California Overtime Law
In California, overtime compensation is governed by the California Labor Code and the Wage Orders of the Industrial Welfare Commission. Since January 1, 2000, employees have been entitled to "daily overtime" at time and one-half when they work in excess of eight (8) hours in a day or "weekly overtime" at time and one-half when they work in excess of forty (40) hours in a week.
In addition, employees are entitled to double time for hours worked in excess of twelve (12) hours per day and hours worked in excess of eight (8) hours per day on the 7th consecutive day worked. California employees are also entitled to penalties equal to a day's wages for up to 30 days following termination if employers fail to pay them in full, including at the time of termination.
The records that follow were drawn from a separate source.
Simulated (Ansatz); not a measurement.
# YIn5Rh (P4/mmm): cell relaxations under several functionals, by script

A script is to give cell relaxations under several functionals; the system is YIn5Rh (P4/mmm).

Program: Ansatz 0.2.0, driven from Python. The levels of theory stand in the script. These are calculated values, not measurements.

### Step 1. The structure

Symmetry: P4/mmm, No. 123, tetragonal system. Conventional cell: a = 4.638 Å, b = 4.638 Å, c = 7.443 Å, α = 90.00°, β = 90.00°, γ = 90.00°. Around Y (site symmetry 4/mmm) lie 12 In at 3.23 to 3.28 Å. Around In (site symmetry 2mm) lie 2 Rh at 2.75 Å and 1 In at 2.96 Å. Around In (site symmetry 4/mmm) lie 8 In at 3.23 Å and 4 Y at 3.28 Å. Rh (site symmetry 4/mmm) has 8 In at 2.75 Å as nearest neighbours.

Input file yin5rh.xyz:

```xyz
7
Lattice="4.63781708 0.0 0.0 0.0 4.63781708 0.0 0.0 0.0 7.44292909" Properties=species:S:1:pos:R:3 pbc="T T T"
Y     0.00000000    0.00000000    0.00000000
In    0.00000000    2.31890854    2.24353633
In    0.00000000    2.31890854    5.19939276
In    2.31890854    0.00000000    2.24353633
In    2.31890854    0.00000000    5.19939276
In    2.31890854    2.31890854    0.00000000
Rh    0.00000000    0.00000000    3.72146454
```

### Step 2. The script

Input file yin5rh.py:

To be exempt, employees must be salaried and fall under one of the overtime exemptions. Employers must pay salaried exempt employees their full salary for any week where the employee was ready, able, and willing to work, and during which the employee performed any work without regard to the number of days or hours worked.
Federal Overtime Law
The Fair Labor Standards Act of 1938 ("FLSA") governs minimum wages and overtime compensation. The FLSA requires employers to pay employees overtime compensation at the rate of one and half times their regular hourly wages for all hours worked in excess of 40 hours per week. The FLSA provides that employees may sue to enforce the overtime provisions of the FLSA. Employees may seek to recover all unpaid overtime compensation plus an equal amount of liquidated damages, as well as attorneys' fees.
Employers have often attempted to evade the overtime compensation requirements by misclassifying employees as "exempt." One exemption covers employees whose job duties are primarily managerial or administrative. However, employees who are basically production workers - even if white collar, and even if well compensated - do not fall within these exemptions.